§ 4. Mr. Dodds
asked the Minister of Education if she is aware of the concern resulting from the developing practice in State schools of adopting unusual coloured and highly-priced uniforms and badges; and, in view of the need for economy in this direction, to draw the attention of schools to the introduction by the British Colour Council of a range of 16 shades which could be used for inexpensive school uniforms.
§ Miss Horsbrugh
In leaving the provision of distinctive school clothing to the discretion of the responsible school authorities I have made it clear that I 424 expect them to exercise the strictest economy and to avoid any unnecessary expense, either to public funds or to parents. I have no evidence that this discretion is being misused.

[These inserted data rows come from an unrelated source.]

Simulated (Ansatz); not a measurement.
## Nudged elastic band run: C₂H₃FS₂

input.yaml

The answer to the second part of the Question is, "No, Sir."
§ Mr. Dodds
Is there no one in the Ministry of Education who can advise school heads that bright colours necessitate pure wool being used instead of mixture wools? Is there not some ground for looking into this matter? Does the right hon. Lady not know that manufacturers and, particularly, parents would welcome a greater interest by the Minister of Education?
§ Miss Horsbrugh
An administrative memorandum was sent to schools on 2nd January, 1952, but I left discretion to the school authorities as to the articles of distinctive clothing to be supplied; I urged that the strictest economy should be observed, and asked them to take the opportunity of reviewing the requirements for school uniforms so that unnecessary expenditure, both to public funds and to parents, should be eliminated.